Where our Presumption ends our Punishment begins

Tuesday, January 18, 2011

`The Ball Is Round´

I was reading Marcela Mora Araujo's archived posts in the Guardian when I came across this line more than once. Araujo's credits her recollection of it to the opening line of the movie Run Lola Run. The quote which is a part of the German lexicon was originally made by Sepp Herberger, manager of the 1954 West German team, orchestrator of the Miracle of Bern triumph.

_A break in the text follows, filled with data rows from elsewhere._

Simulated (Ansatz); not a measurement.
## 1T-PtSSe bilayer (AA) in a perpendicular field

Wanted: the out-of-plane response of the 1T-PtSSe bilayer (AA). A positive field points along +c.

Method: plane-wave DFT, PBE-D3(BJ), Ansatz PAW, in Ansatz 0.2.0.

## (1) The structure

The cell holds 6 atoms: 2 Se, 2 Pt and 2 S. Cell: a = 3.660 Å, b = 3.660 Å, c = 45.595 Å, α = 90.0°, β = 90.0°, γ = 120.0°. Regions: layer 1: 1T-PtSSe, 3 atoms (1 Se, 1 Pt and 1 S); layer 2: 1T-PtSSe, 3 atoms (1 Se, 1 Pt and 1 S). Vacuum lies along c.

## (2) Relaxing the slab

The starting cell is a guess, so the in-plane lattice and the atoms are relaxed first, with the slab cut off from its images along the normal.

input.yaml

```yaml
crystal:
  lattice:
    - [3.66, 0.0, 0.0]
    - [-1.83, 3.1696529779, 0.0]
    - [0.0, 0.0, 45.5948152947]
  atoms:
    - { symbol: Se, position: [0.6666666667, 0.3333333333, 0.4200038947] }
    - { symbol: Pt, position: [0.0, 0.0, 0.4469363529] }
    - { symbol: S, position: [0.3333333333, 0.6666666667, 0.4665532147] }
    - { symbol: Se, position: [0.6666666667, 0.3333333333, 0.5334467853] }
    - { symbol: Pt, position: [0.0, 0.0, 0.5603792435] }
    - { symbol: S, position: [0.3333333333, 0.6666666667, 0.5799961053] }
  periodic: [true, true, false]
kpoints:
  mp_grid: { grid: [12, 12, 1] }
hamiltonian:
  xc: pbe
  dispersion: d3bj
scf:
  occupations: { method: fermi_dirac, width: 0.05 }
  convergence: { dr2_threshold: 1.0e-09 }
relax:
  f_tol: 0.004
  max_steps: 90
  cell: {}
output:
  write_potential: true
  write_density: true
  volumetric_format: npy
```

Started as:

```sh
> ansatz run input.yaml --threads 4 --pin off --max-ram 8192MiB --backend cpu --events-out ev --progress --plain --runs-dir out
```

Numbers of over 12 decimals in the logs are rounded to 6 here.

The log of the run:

My most recent encounters with the phrase were during my trip to South Africa for the World Cup a few months ago. But it was spoken neither by my first companions, a pair of Irish, whose team were so disgracefully denied a presence by Henry's sleight of hand nor by the Argentines who might have been tempted to contemplate the shortness of cycles by the replay of the Mexico-Germany sequence from 4 years ago. In fact, it was the black South Africans I met who seemed to have a particular fondness for it. Each occasion involved the concurrence of an African defeat and a desire to perhaps forestall my eager analysis.

The sardonic smile and morose fatality with which it was uttered however gave me the impression that the metaphor, though freshly acquired, enshrined a familiar sentiment. It carried the spectre of hope crashing, the ebb and flow of emotion, the cyclicality of anticipation and disappointment as events continue their parallel unsympathetic course.

`After the game is before the game.´ `The ball is round. The game lasts 90 minutes. Thats a fact. Everything else is pure theory. ´ Herberger's intuitions are perhaps lost but the profundity of his words continue to grow.